Today US Airways announced its merger with the bankrupt American Airlines to the tune of $11 billion dollars. However, the new fleet, which will now be the largest in the US above United, will go under the name American Airlines. If they can get through all of the red tape, it is speculated this deal should be closed by September. What do you want to bet that won’t happen??
I don’t know about you, but for the last 10 years I have tried to stay as far away from both airlines due to bad service, old planes, layovers, etc. On so many levels, neither were very appealing. But that doesn’t mean I’m curious to see how it will effect the market.

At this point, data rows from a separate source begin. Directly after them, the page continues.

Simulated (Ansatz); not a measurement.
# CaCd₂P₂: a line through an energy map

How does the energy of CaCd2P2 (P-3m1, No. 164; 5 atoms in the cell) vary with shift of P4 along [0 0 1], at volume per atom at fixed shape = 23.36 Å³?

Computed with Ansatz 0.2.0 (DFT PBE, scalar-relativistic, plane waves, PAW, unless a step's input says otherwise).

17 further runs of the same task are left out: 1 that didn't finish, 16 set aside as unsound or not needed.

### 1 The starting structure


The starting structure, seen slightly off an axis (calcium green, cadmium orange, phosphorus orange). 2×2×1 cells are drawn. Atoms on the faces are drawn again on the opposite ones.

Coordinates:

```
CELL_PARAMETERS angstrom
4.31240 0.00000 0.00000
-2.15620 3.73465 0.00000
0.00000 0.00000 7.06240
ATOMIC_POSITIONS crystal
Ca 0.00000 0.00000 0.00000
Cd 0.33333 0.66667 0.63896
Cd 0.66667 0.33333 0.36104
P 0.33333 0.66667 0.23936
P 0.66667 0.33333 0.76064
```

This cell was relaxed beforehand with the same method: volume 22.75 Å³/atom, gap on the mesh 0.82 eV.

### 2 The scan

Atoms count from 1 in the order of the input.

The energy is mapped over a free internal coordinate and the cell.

“The past eight years have been merger mania for airlines: Delta and Northwest, Continental and United, Southwest and Air Tran, and now U.S. Airways and American. If this latest deal is approved, we’ll have just four major domestic airlines. You might think all this is going to lead to much higher prices for flights, so you might be surprised to hear…there’s less competition in some places, but John Kletzel (from Price Waterhouse Cooper) says airline mergers are different” and will not have an impact on prices.” – Dan Bobkoff, NPR
Some say the merger is in the best interest of the airlines, employees, and travelers. It’s not front page news that discount sites, gas prices, and a host of other issues have caused airline profit margins to suffer. According to NPR, American employees have been unhappy for a while now so this should “re-energize them” and get your better service. Their existing routes don’t overlap much, so the new American will have a bi-coastal presence.
Of course as travelers we are sympathetic to the employees, but let’s be honest, we want to know about our miles and frills.
Travel expert Gary Leff (my go-to source for all travel fine print), says here it’s too soon to tell how the frequent flier programs and perks will play out. But, for example, if people were frequently getting upgraded due to lax rewards programs, this could mean those people are headed to the back of the bus.
John Kelley of ThePointsGuy.com said in an interview, “January, I used 110,000 U.S. Airways miles and flew to South Africa. That same exact trip using American miles would be 150,000.” So even though your “miles are safe.” you might need more to get from A to B. Whatever the case may be, you don’t have much choice in that matter.
Now, if you really want to win the rewards game, you can apply for this credit card BEFORE the merger (apparently multiple times) and cancel it. To be strategic about it, read Gary’s plan.
As I can attest from the United-Continental merger, this will take a VERY long time to sort out, so you’re safe for now. On the bright side, I really don’t think it can get much worse for you as an American or US Airways frequent flier. If anything they are going to have to up their game to stay competitive with United and Delta.